Run migrations (this will enable the pgvector extension and create the ai_entry_embeddings table):
php artisan migrate
Configuration
The configuration file is published to config/ai-entry-embeddings.php.
Collections and Fields
You must explicitly list which collections and fields to extract. Nothing is extracted by default -- this prevents accidentally exposing sensitive data to the AI.

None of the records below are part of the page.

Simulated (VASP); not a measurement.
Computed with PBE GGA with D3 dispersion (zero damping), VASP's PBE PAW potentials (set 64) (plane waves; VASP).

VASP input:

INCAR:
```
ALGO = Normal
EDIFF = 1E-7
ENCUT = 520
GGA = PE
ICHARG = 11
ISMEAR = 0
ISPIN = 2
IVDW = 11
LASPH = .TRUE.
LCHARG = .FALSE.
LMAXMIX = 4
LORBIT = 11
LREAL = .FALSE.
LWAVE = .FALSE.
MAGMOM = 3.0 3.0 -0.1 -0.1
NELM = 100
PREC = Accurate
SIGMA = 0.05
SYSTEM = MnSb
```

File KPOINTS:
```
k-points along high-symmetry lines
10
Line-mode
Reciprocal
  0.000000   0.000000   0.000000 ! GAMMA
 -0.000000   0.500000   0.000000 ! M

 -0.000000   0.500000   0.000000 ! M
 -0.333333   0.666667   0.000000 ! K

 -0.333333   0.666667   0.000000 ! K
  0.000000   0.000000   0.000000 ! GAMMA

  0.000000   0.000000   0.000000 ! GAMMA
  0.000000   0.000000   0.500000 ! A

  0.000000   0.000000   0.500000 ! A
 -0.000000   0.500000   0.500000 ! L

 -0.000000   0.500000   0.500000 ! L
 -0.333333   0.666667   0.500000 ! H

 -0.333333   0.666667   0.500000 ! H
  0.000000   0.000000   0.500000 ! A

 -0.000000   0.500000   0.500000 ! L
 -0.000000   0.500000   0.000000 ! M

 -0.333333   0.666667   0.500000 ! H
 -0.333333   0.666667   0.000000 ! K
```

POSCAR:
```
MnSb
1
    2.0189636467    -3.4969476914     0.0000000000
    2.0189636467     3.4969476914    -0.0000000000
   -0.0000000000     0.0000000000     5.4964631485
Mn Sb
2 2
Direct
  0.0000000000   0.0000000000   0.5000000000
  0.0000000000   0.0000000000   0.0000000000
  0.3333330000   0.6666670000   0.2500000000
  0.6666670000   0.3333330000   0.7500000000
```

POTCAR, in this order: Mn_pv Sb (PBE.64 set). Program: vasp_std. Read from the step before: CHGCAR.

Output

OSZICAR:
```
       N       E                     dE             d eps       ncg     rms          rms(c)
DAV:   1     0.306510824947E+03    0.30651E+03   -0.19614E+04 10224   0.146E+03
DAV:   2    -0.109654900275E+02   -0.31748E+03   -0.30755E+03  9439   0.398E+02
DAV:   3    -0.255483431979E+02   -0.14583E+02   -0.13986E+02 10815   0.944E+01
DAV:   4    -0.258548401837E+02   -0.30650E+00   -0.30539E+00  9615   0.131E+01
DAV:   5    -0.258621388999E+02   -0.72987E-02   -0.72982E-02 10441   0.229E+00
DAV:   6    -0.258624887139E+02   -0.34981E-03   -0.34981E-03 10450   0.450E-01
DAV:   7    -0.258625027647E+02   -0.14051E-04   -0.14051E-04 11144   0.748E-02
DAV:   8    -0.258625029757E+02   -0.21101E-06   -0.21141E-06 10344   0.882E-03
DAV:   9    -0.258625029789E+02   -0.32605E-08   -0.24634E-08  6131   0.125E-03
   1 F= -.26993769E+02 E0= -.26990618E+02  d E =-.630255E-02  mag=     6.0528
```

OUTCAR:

'collections' => [ 'pages' => [ 'fields' => ['title', 'page_builder'], ], 'blog' => [ 'fields' => ['title', 'content'], ], ],
To use a custom extractor for a specific field, pass an array of extractor classes:
'collections' => [ 'pages' => [ 'fields' => [ 'title', 'custom_field' => [\App\Extractors\MyCustomExtractor::class], ], ], ],
Embedding Dimensions
'embeddings' => [ 'dimensions' => 1536, ],
This value is used both during migration (to size the database column) and at runtime (when calling the embedding API). Changing it after the initial migration requires a new migration to alter the column size, and all existing embeddings must be regenerated since vectors of different dimensions are incompatible.
Only Published
When enabled (default), draft entries are skipped:
'only_published' => true,
Field Type Extractors
The addon ships with extractors for common Statamic field types:
| Field Type | Extractor | Behavior |
|---|---|---|
text |
ExtractTextField |
Returns the raw string value |
textarea |
ExtractTextField |
Returns the raw string value |
markdown |
ExtractMarkdownField |
Converts Markdown to HTML, then strips to plain text |
bard |
ExtractBardField |
Splits prose and sets into separate chunks |
replicator |
ExtractReplicatorField |
One chunk per set, with nested field extraction |
grid |
ExtractGridField |
One chunk per row, with nested column extraction |
select |
ExtractSelectField |
Returns the option label(s) |
You can override or add mappings in the default_field_extractors config key.
Field types listed in ignored_field_types (e.g. toggle, assets, date) are never extracted.
Extending
Custom Field Extractor
Implement FieldExtractorInterface and return an array of ContentChunk objects:
use Byte5\AiEntryEmbeddings\Pipelines\Extraction\ContentChunk; use Byte5\AiEntryEmbeddings\Pipelines\Extraction\Contracts\FieldExtractorInterface; use Statamic\Entries\Entry as StatamicEntry; use Statamic\Fields\Field; class ExtractMyField implements FieldExtractorInterface { public function extract( StatamicEntry $entry, string $fieldHandle, mixed $value, Field $field, string $parentPath = '', ): array { $path = $parentPath !== '' ? "{$parentPath}.{$fieldHandle}" : $fieldHandle; return [ new ContentChunk( text: (string) $value, fieldHandle: $fieldHandle, path: $path, metadata: ['field_handle' => $fieldHandle], ), ]; } }
Register it either globally in config:
'default_field_extractors' => [ 'my_type' => \App\Extractors\ExtractMyField::class, ],
Or per-field in a collection:
'collections' => [ 'pages' => [ 'fields' => [ 'my_field' => [\App\Extractors\ExtractMyField::class], ], ], ],
Events
| Event | When | Payload |
|---|---|---|
ContentExtracted |
Chunks were successfully extracted | ExtractionPayload |
EmptyExtractionCompleted |
Extraction completed with zero chunks | ExtractionPayload |
Control Panel
The addon registers a navigation section under AI Tools in the Statamic control panel, with a landing page and an embeddings overview. Access is gated by the view AI entry embeddings permission.
License
This addon is open-sourced software licensed under the GNU General Public License v3.0 (GPL-3.0). See LICENSE for details.